Outdoor Supacentre Pty Ltd, trading as 4WD Supacentre, has copped a penalty of $302,500 for sending over 83,000 marketing text messages in breach of Australian spam laws.
An investigation by the Australian Communications and Media Authority (ACMA) revealed that between December 2022 and May 2023, Outdoor Supacentre sent 81,698 unsolicited text messages and 1,575 texts to customers who had previously opted out.
ACMA member Samantha Yorke said Australians are becoming increasingly frustrated about receiving commercial promotions from companies without their agreement. In the 11 months before opening its formal investigation, the ACMA sent five spam compliance alerts to Outdoor Supacentre after receiving consumer complaints.
“Businesses have a responsibility not to send unwanted spam and also to respect people’s wishes when they ask to stop receiving these messages,” Ms Yorke said. “The alerts serve as a warning that businesses may have compliance issues with their e-marketing systems, so it’s disappointing that Outdoor Supacentre didn’t take the opportunity to adequately address the problems before we had to step in.”
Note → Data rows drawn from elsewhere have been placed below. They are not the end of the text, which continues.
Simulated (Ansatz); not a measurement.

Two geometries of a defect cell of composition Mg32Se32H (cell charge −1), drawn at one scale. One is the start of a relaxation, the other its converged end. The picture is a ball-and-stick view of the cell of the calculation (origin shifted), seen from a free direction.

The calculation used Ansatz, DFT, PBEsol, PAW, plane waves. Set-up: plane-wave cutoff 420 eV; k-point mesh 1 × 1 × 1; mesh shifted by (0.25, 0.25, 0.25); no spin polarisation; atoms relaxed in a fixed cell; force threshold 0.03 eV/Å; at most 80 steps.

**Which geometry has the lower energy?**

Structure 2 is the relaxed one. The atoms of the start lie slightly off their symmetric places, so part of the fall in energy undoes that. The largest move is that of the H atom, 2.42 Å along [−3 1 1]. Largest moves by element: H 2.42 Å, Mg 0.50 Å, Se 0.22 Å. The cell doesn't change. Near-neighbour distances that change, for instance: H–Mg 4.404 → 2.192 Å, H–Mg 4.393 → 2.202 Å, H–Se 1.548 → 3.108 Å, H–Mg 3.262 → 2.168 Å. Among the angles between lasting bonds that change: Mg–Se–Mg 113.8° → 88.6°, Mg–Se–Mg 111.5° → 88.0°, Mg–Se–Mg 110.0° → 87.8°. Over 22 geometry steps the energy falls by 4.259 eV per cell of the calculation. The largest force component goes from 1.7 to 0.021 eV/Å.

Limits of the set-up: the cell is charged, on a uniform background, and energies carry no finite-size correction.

Under spam regulations, businesses must obtain consent from recipients before sending e-marketing messages and include an unsubscribe option. Any unsubscribe requests must be processed within five business days.
In addition to the penalty, ACMA has secured a three-year court-enforceable undertaking from Outdoor Supacentre. This commitment involves appointing an independent consultant to review compliance with spam regulations and making necessary improvements, with regular reporting to ACMA.
“Any business that conducts e-marketing needs to follow the rules and the way you do that is by regularly reviewing your processes to ensure they remain within the law. Outdoor Supacentre used a third-party provider for elements of its marketing processes, but companies can’t outsource their compliance obligations,” Ms Yorke said.
Enforcement of the spam unsubscribe rules is one of the ACMA’s compliance priorities and over the last 18 months businesses have paid more than $12.5 million in penalties for breaches of the spam rules.